India is in the midst of implementing PMGSY, a $35-billion national level Rural Road Program designed to provide basic road access to rural communities. The World Bank is supporting PMGSY through a series of lending operations ($1.8 billion in Bank funding) and significant knowledge support. A key element of the Bank’s support has been to integrate a “climate and green growth lens” into these efforts in cost-effective ways.
How is “green growth” benefitting India? One important dimension of that effort has been the use of environmentally optimized road designs, which has resulted in quality infrastructure using local and marginal materials, providing both economic and environmental benefits. Where available, sand deposits accumulated from frequent floods, industrial by-products, and certain types of plastic, mining, and construction waste have been used to good effect. Designs that use such materials have been about 25% cheaper to build, on average, than those requiring commonly used rock aggregates. The environmental benefits of using the above materials, in terms of addressing the big disposal problem of such materials and reducing the consumption of scarce natural stone aggregates, are as significant as the cost savings.
A second “green growth” dimension has been focusing investments on the “core” network, i.e. the network India needs to develop in order to provide access to all villages. Relative to a total rural road network of about 3.3 million kilometers, the core network that falls under PMGSY stretches over only 1.1 million kilometers. Prioritizing construction and maintenance on those critical road links will bring down costs as well as the associated carbon footprint.

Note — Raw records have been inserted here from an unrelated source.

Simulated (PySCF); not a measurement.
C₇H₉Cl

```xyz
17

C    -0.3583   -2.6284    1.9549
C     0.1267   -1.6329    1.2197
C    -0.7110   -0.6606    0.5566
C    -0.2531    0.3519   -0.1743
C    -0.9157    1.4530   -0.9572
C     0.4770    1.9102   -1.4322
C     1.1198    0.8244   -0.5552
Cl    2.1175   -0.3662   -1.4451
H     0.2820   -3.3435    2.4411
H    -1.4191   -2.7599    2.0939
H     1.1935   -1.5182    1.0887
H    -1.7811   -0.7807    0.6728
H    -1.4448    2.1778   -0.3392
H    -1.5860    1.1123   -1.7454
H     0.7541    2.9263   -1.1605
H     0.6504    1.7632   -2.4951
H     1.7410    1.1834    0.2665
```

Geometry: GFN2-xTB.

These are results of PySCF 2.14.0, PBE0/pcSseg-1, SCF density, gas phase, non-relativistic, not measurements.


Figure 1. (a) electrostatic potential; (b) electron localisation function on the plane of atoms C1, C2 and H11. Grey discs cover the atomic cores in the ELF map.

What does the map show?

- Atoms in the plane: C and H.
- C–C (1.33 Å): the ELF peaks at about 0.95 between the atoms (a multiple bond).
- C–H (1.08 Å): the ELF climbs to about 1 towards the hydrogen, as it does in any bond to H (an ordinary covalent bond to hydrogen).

The third most important dimension has been good management of road assets. Though it is not always obvious, good asset management minimizes both losses in road asset value and greenhouse gas (GHG) emissions. Proper asset management would help India minimize the annual losses in road asset value by about $20 billion and an equivalent amount in vehicle operating costs. Evidence from the Bihar Rural Roads Project, for example, shows that sound asset management could neutralize the increase in GHG emissions from the expected traffic growth of 7% per year.
Much of India’s existing rural road network has suffered serious damage from increasingly severe and prolonged floods, sudden cloudbursts, high rainfalls, landslides, and other climatic events. One of the key issues is that much of the existing network was built without much regard to climate resilience and has not been properly maintained, making it vulnerable to climate extremes. To address this, the World Bank is conducting assessments to identify the most vulnerable road sections and design suitable retrofitting programs. The Bank is also supporting the Indian Ministry of Rural Development’s efforts to establish asset management plans, appropriate maintenance policies and introduce innovative maintenance contracts, including through community-based approaches.
What’s needed to strengthen “green growth” practices? The above efforts require intensified focus on research and development. One key issue is to avoid under or over designing: we need to determine how much should be invested in resilience based on the specific risks that prevail in different geographical locations. The performance of the new designs and materials also needs to be studied on a long-term basis. The World Bank is supporting further research to develop suitable designs and construction standards, retrofitting existing bridges and culverts for climate resilience, and developing good practice manuals.
Finally, capacity building is key — that’s why much effort has been put into making sure that road agencies and the road building industry incorporate these green growth perspectives into their practices. To achieve this, the government of Bihar is establishing a “Climate Resilience and Green Growth Strategy” for its rural road sector under the Bihar Rural Roads Project.
Toward sustainable “road access for all.” Although these initiatives are still evolving, they demonstrate how climate resilience can be mainstreamed into the road sector and also enhance the sector reforms. In addition to serving as an important template for other countries, it will also help advance the message, both within and outside the Bank, that the recent Climate Change Action Plan of the World Bank is not yet another corporate requirement, but instead a big opportunity to harness significant efficiency gains, promote a culture of innovation and research, and provide better access to rural communities while realizing major environmental gains in the process — a step in the right direction toward achieving “road access for all” in a sustainable way.
This effort has been supported by the Australian Government’s Department of Foreign Affairs and Trade (DFAT) and the Korean Green Growth Trust Fund (KGGTF), a partnership between the World Bank Group and the Republic of Korea.